Then, on top of that, there was never the slightest intention by the Fed (or the corrupt ECB, corrupt Bank of Canada, or corrupt Bank of England) to withdraw any of the new funny-money they injected into the economy.

Yes, "velocity of money" is also a relevant factor. It's because there is basically ZERO velocity of money in the U.S. Ponzi system that it hasn't already imploded via hyperinflation. But because there is no resemblance between Western fraud-currencies and any legitimate monetary system, comparisons are problematic.
Vincent Cate 3 years ago at 11:39 AM
The Fed used to talk about an "exit strategy" but it is hard to know if they really ever intended to. It does seem like people like Peter Schiff were right though that they won't ever withdraw it.
Vince Cate 3 years ago at 6:29 AM
"What would we think if we saw a boy with a new bicycle, but four years later the boy is still riding around with the training wheels on his bike?"

Love it!
Dwain Dibley 3 years ago at 2:38 PM
According to that Fed chart, the U.S. bankster system is still $6.8-Trillion in the hole. They don't have the money to cover the customer deposits, which are credited and which, translates into bankster debt that they cannot pay. You must keep in mind that, with very few exceptions, all of commerce is conducted in credit/debt, not legal tender money. This means that when this fraud finally implodes, all that trillions in credit is going to !POOF! out of existence, leaving nothing behind but the massive debts, with only $1.39-Trillion in legal tender cash to service them with...... Something to consider...
Jeff Nielson 3 years ago at 9:17 AM
Don't worry, Dwain.

I'm VERY aware of how our "capitalist" system has been perverted into a system of pure debt/credit:

MIKE 3 years ago at 5:24 PM


Justin S 3 years ago at 9:28 PM
You better cover those S&P shorts now....every year that ends in 5 since the stock market opened (2015) has been an up year from the January 1st market open. Just sayin....
BGlett 3 years ago at 7:45 PM
Great article. Meanwhile, productive capital is neglected because financial debt churning and spending activity becomes more and more the national "product", while even more debt is issued in order for the financial/academic/entertainment/government nonproducers to be able to buy the real goods they need to survive. These were previously paid for via domestic trade in goods produced by hard capital and productive labor, with money only being an intermediary store of value. Add the lack of capital in to the financial denouement described in the article, and you will see just how deep our abyss-to-come is.
Jeff Nielson 3 years ago at 11:53 AM
BGlett, I wouldn't personally describe the problem in our economies as "a lack of capital". Rather (as you also observed) this capital is exclusively fed into our economies as DEBT.
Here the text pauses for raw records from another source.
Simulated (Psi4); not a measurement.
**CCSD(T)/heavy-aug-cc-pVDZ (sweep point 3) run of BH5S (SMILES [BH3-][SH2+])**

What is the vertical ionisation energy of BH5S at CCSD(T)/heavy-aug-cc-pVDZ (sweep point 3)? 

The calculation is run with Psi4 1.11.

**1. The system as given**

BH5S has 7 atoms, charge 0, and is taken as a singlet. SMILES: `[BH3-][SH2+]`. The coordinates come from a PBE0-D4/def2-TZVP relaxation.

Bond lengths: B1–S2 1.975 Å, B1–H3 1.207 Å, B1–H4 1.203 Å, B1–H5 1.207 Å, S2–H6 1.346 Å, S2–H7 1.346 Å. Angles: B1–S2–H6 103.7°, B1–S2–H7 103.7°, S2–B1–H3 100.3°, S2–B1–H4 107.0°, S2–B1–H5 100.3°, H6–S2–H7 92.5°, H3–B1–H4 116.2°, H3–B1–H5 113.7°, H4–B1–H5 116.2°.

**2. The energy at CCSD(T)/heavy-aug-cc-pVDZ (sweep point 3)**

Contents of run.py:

All new "capital" (i.e. the money-printing) is handed to the Big Banks, for free. But they don't invest that capital into our economies. They LEND it into the economy, encumbering all this capital with compounding debt. Debt slavery.

john doe 3 years ago at 10:48 PM
The term hyperinflation is misleading as if it's some sort of
inflation, rather than something totally different.

Inflation is an increase in the tokens used as money, while hyperinflation is a repudation of the tokens so that they no longer are money.

Repudation doesn't take an increase in the number of tokens -- just a change of mind on their value.
Jeff Nielson 3 years ago at 11:56 AM
John, people can (and do) words in different contexts. I provided the correct, economic definition of "inflation". I provided a chart which showed a HYPERBOLIC inflation. There is no other, possible term to describe what is depicted in that chart other than "hyperinflation".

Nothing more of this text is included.